This lucky German continues:

“A European at the age of 25, with little money but a lot of ambition and ideas, could not expect to move outside his own country–move to say the center of France, or the center of Italy, Belgium or any other country–and have much prospect of succeeding. He would remain an outsider.”

In the wake of the riots in France, there’s been a lot written about the Islamist influences, the lack of assimilation into French life, the stagnant economy – all of which show the worst sides of both religious and economic life as its now exists in Europe. The litany of European woes is just too long to list.

There is no doubt that America, as a nation of immigrants, assimilites foreigners much easier than European countries do; I never expect to pass for an Italian, no matter how long I live here. The problems France and other European nations are facing should teach us just how exceptional America really is, and how thankful we should be for our blessings, despite our own gathering problems of national identity and multiculturalism. (On these, see Charles Kesler’s recent Heritage Foundation lecture.)

In another post next week, I’ll try to show you how just how absurdly difficult it is to reform European ways…but I don’t want to ruin my weekend.

Kishore Jayabalan Kishore Jayabalan is director of Istituto Acton, the Acton Institute's Rome office. Formerly, he worked for the Vatican's Pontifical Council for Justice and Peace as the lead policy analyst on sustainable development and arms control. Kishore Jayabalan earned a B.A. in political science and economics from the University of Michigan, Ann Arbor. In college, he was executive editor of The Michigan Review and an economic policy intern for the U.S. Chamber of Commerce. He worked as an international economist for the Bureau of Labor Statistics in Washington, D.C. and then graduated with an M.A. in political science from the University of Toronto. While in Toronto, Kishore interned in the university's Newman Centre, which led to his appointment to the Permanent Observer Mission of the Holy See to the United Nations in New York. Two years later, he returned to Rome to work for the Pontifical Council for Justice and Peace as the Holy See's lead policy analyst on sustainable development and arms control. As director of Istituto Acton, Kishore organizes the institute's educational and outreach efforts in Rome and throughout Europe.

Comments

  • krackdown

    “””There is no doubt that America, as a nation of immigrants, assimilites foreigners much easier than European countries do; I never expect to pass for an Italian, no matter how long I live here. The problems France and other European nations are facing should teach us just how exceptional America really is, and how thankful we should be for our blessings, despite our own gathering problems of national identity and multiculturalism. “”

    lol, keep on dreaming mate, uprising of young in france aren’t unemployement nethier poverty, it’s about revolting against fascist comments from a minister, and here in france, the last democraty it’s healthy when peoples react to insults to french constitution, now don’t be fool, france have 75% less underpoverty peoples than USA, and we can get water bottles to ours country fellas in les than 5 days!

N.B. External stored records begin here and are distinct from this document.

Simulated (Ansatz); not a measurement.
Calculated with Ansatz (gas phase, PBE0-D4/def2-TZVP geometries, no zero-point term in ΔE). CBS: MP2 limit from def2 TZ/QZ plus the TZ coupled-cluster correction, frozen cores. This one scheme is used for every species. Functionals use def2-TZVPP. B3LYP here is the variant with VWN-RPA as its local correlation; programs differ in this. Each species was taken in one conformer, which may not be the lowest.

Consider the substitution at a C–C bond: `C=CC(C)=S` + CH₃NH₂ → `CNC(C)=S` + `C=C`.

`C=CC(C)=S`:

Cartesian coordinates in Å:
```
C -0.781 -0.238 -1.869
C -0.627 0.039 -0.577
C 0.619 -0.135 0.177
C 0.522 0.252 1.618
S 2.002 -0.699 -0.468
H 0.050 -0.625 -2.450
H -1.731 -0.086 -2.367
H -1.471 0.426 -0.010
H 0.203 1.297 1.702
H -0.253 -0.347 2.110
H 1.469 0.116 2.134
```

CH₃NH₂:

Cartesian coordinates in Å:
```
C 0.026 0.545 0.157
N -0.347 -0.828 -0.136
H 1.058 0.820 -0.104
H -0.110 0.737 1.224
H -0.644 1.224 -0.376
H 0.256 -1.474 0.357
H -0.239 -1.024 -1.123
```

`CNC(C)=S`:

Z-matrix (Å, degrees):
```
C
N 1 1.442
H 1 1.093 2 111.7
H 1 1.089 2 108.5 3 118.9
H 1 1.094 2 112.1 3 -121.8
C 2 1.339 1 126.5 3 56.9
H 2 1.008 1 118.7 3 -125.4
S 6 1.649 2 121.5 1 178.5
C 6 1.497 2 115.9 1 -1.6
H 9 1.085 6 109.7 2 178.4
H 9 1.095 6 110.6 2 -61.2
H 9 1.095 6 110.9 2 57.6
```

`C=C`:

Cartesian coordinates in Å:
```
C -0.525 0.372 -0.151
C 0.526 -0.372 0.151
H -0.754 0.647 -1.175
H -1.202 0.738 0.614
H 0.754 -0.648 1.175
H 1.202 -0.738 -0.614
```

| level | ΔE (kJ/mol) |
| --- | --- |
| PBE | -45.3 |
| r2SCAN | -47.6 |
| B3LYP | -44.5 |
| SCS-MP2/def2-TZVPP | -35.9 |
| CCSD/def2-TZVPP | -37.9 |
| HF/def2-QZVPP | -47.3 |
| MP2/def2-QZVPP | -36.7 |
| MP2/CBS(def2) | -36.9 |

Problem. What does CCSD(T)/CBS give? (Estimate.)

    hundreds of young revolting would makes a civil war in yoyrs words? so as feared litle weasel you are, you never went into a revolution, even your article isn’t a revolution into a country where medias give food to his francophobian readers rather than relating facts and reality!

  • “A European jihad or an intifadeh being carried out by self-proclaimed terrorists who have a worldwide agenda. It isn’t unemployment that causes the rioters to shout, “Allah Akbar” as they torch cars and buildings. They are seeking the establishment …

  • “it’s about revolting against fascist comments from a minister,”

    You mean the “fascist comments” about rioters being “scum” that came a few days after the rioting started? Or something else? Fill us in, here…

    Who knows? Perhaps it [i]is[/i] a preemptive uprising against the possibility of future potential fascism. And maybe France [i]does[/i] assimilate immigrants better than America – in pretend make-believe fakeworld.

  • AGS

    Pardon me, but I seem to recall something about over 10,000 French people died in a heatwave a few years ago. Can you imagine that happening in America? No, I can’t either.

    A few water bottles might have helped at that time – I don’t think any were delivered.